Most of day one of the Trump era was spent in a down haze, trying to keep the despair and negativity from seeping in, but I found the perfect antidote that evening at “Speak It Easy: Creative Food for the Soul“, a monthly event organized by Sam, aka Samantha Parks Bulls Daughter, aka @bullsdaughter, and hosted by the Callaloo Caribbean Kitchen in Long Beach.

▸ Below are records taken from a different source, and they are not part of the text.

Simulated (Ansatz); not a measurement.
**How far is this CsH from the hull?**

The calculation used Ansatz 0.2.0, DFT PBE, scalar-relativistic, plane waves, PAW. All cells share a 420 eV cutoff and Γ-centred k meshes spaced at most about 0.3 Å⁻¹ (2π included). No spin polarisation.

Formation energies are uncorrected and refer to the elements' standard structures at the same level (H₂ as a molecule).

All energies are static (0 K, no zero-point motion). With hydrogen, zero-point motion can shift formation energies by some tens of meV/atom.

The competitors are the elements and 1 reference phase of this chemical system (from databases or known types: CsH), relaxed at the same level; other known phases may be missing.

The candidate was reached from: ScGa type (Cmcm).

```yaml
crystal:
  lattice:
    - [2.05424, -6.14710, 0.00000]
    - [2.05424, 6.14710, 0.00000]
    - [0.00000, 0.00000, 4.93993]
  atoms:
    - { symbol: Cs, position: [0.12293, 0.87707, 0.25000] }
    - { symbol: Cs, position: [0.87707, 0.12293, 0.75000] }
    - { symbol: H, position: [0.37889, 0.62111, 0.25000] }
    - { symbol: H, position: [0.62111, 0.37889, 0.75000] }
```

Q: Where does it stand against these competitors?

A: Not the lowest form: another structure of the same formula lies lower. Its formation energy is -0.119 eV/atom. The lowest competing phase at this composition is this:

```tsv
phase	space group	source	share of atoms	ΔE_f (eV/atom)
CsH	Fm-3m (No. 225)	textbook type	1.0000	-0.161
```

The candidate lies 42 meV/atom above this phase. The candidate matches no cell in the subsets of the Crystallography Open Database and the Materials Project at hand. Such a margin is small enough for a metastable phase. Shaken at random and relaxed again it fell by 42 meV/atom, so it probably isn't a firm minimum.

SIE (Speak It Easy) is the manifestation of the positive energies of Sam and her collaborators: Shelley Bruce, Lance Lowe, and Donovan Brown. Sam is a transplant from Kansas, of all places, has spent time time as a barista, and is now a yoga instructor who will be teaching at Flow LBC, the new yoga studio that Ramona Magnolia Tamulinas is opening in Wrigley. In addition to those talents Sam is a connector, a radiator of positive vibrations, a very talented singer and performer, a genuine live wire, and an all-around great person to be around. Being a connector, Sam does not want her event pigeonholed as a “poetry slam” or a music-dominated “open mic”, so she has revived the vaudeville concept. From Wikipedia, “A typical vaudeville performance is made up of a series of separate, unrelated acts grouped together on a common bill”. It is kind of like a set in Mathematics: what do the elements of a set have in common? They are all in the same set. What do the acts in a vaudeville show have in common? Only that they are in the same show. Leaves a lot of room for flexibility in scheduling! Samantha is also an animated and engaging MC, and the interludes between acts were as entertaining as the acts themselves.
The SIE format is to have a number of invited, featured, guests, and intermix that with an open sign-up list. The evening opened with a musical set by The Black Noise, a collaboration between SIE parter Donovan Brown and Victor Ojadughele. I had encountered them in the past, and had written about them in a review of the Definitive Soapbox. I had been impressed by them at that time, and they got the evening off to a great start. The audience, quite subdued to that point as everyone was pretty much involved in trying to process the news du jour, was energized by their spirited performance.
The Black Noise was followed by a couple of spoken word artists, and then a mixed spoken word/music performance by Kyoko. A common theme at the opening of each set was how to deal with the new reality, and the general theme was “bring it on, we will deal with this too.” There was a very funny comedy performance by Marie, and inspired and touching readings by SIE co-founder Shelley Bruce and featured artist Darrius Bradford.
Next up was my favorite young artist, Deja Nichole! Deja was there with her lovely mother, Joanne, and her beautiful grandmother. She opened with a duet composed for this performance with her friend Nikki Cicero, and then performed a couple of original songs, one of which I am including here. You can find additional Deja videos in my coverage of her birthday show and Tyler Curley’s feature performance, both at the Fox Coffee House.
Deja was followed by a comedy act, the inimitable Mardy MacFly, who cut a trim figure in all red and delivered a hilarious performance. His material is fresh and accessible to mixed audiences, and his delivery and brand of physical comedy were very effective. I am regretting that I didn’t get any video of his performance, but as he is well worth seeing again I am sure I will be able to do a better job next time I see him.
I first met Sam in the context of an open house at Flow LBC when she performed with her a capella trio, Bedlam Lullaby. I had seen one of her sisters-in-song, Cameo Adele earlier that evening, and was very happy at the end to see that they had been joined by their third member, Denicar Bergancia. Cameo Adele, by the way, recently released a solo effort, To You From Venus that I highly recommend and is well worth listening to. Bedlam Lullaby closed the show with a perfectly placed and emotional rendition of “We Shall Overcome.” It was a perfect end to a perfect evening, and I am pretty sure that everyone there left in a much better frame of mind than they had entered.